Given $R$-module homomorphisms $\alpha : A \rightarrow M$ and $\beta : B \rightarrow M$, define $\Phi(\alpha,\beta) : A \times B \rightarrow M$ by $\Phi(\alpha,\beta)(a,b) = \alpha(a) + \beta(b)$. Note that, for all $a_1,a_2 \in A$, $b_1,b_2 \in B$, and $r \in R$, we have

 $\Phi(\alpha,\beta)((a_1,b_1) + r \cdot (a_2,b_2))$ = $\Phi(\alpha,\beta)((a_1 + r \cdot a_2, b_1 + r \cdot b_2))$ = $\alpha(a_1 + r \cdot a_2) + \beta(b_1 + r \cdot b_2)$ = $\alpha(a_1) + r \cdot \alpha(a_2) + \beta(b_1) + r \cdot \beta(b_2)$ = $\Phi(\alpha,\beta)(a_1,b_1) + r \cdot \Phi(\alpha,\beta)(a_2,b_2)$.
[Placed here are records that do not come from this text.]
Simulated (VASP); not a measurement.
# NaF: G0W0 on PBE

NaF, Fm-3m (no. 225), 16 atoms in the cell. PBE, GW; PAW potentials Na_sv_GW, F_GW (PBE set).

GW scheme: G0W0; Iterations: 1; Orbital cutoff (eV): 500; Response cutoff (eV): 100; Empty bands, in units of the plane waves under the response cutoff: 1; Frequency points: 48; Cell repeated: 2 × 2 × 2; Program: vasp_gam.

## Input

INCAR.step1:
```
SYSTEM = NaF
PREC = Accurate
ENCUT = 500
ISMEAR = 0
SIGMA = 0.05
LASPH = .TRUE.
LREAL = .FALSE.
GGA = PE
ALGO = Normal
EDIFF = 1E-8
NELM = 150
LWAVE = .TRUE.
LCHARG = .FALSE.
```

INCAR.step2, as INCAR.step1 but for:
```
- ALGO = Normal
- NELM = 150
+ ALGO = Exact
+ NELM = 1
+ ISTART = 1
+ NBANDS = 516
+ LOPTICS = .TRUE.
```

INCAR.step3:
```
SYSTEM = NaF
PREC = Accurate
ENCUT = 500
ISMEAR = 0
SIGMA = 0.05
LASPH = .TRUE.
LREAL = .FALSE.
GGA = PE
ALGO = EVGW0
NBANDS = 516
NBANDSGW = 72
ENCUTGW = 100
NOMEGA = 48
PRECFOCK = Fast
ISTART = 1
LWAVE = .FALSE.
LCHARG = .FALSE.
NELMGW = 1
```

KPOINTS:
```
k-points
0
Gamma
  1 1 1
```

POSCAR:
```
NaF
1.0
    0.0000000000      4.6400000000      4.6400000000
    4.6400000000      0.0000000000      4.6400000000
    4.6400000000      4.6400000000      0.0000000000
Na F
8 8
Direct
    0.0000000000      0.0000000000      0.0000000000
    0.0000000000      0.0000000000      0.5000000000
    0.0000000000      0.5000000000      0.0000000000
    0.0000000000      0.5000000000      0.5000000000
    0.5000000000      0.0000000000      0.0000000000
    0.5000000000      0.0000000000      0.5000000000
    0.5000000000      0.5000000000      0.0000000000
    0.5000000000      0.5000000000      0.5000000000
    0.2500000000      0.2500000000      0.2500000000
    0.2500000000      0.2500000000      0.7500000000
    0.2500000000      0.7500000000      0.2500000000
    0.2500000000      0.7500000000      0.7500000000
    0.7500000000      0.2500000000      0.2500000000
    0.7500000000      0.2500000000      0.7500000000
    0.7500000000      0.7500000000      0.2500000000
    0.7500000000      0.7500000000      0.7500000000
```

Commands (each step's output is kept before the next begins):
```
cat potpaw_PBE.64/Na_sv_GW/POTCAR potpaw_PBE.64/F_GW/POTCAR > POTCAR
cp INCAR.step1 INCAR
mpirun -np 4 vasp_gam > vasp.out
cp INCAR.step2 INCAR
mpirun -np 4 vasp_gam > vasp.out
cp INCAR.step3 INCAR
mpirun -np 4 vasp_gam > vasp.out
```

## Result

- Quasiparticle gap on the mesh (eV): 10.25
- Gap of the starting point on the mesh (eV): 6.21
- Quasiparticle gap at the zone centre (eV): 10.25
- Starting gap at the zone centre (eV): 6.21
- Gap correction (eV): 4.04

So $\Phi(\alpha,\beta) : A \times B \rightarrow M$ is an $R$-module homomorphism. Consider the map $\Phi : \mathsf{Hom}_R(A,M) \times \mathsf{Hom}_R(B,M) \rightarrow \mathsf{Hom}_R(A \times B, M)$. We claim that $\Phi$ is an $R$-module homomorphism. To see this, let $\alpha_1,\alpha_2 : A \rightarrow M$ and $\beta_1,\beta_2 : B \rightarrow M$ be $R$-module homomorphisms and let $r \in R$. Now

 $\Phi((a_1,b_1) + r \cdot (a_2,b_2))(a,b)$ = $\Phi(\alpha_1 + r \cdot \alpha_2, \beta_1 + r \cdot \beta_2)(a,b)$ = $(\alpha_1 + r \cdot \alpha_2)(a) + (\beta_1 + r \cdot \beta_2)(b)$ = $\alpha_1(a) + r \cdot \alpha_2(a) + \beta_1(b) + r \cdot \beta_2(b)$ = $\Phi(\alpha_1,\beta_1)(a,b) + r \cdot \Phi(\alpha_2,\beta_2)(a,b)$ = $(\Phi(\alpha_1,\beta_1) + r \cdot \Phi(\alpha_2,\beta_2))(a,b)$.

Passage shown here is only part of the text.